Plea seeking gender-neutral rape law filed in Supreme Court1 min read . Updated: 24 Oct 2018, 10:35 PM IST
Section 375 of the Indian Penal Code (IPC) does not take into account non-consensual sexual assault inflicted on a man by a woman
New Delhi: A petition was filed in the Supreme Court (SC) on Wednesday challenging the constitutional validity of the provisions of the existing law on rape, on the ground that it was not gender-neutral.
Section 375 of the Indian Penal Code (IPC), 1860, only covers instances of rape of a woman by a man.
It does not take into account non-consensual sexual assault inflicted on a woman by a woman, on a man by a woman, on a man by another man, on transgender by another transgender or a man or woman.
The plea filed by non-governmental organization (NGO) Criminal Justice Society of India sought that the definition of rape under Section 375 be held ‘ultra vires’ for being ‘discriminatory and violative of Articles 14 (right to equality), 15 (prohibition of discrimination on grounds of religion, race, caste, sex..) and 21 (right to life and personal liberty) of the Constitution’. It is still to be heard by the court.
The petition noted the lack of acknowledgment of male and transgender victims of rape under the legal framework and the impending need of the same.
It relied on the September decision of the apex court decriminalizing sexual relations between consenting homosexual adults and contended that the court did not equate non-consensual carnal intercourse against the order of nature (between any two or more adults) as sexual assault and continued to deem it as an unnatural offence.
The Law Commission of India, in its 172nd report in 2000, had proposed that rape laws in the country be made gender neutral, by substituting the definition of ‘rape’ with that of ‘sexual assault’.

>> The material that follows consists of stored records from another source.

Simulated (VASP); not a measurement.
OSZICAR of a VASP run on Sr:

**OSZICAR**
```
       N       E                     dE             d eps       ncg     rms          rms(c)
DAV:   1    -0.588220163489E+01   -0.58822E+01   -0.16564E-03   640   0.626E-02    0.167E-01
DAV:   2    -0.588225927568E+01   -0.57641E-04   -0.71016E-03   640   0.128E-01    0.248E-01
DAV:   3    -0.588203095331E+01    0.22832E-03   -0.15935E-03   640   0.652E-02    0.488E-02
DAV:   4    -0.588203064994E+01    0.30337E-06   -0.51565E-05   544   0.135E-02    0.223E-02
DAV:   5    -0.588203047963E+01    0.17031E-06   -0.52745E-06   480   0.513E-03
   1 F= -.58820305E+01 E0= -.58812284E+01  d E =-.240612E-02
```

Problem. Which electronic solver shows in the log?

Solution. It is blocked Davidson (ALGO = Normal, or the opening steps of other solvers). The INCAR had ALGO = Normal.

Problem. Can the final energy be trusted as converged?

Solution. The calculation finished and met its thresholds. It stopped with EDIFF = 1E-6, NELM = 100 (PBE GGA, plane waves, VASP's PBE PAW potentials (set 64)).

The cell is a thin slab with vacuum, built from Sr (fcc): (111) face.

In 2012, the Union Cabinet through the Criminal Law (Amendment) Bill, 2012, had proposed to make rape a gender-neutral offence by replacing the term ‘rape’ with that of ‘sexual assault’.
This was superseded by the enactment of the Criminal Law (Amendment) Act, 2013, which widened the definition of rape to include acts other than forcible peno-vaginal penetration or sexual intercourse.
The Criminal Law (Amendment) Act, 2013 did not make any changes to include men or transgenders as victims under the law.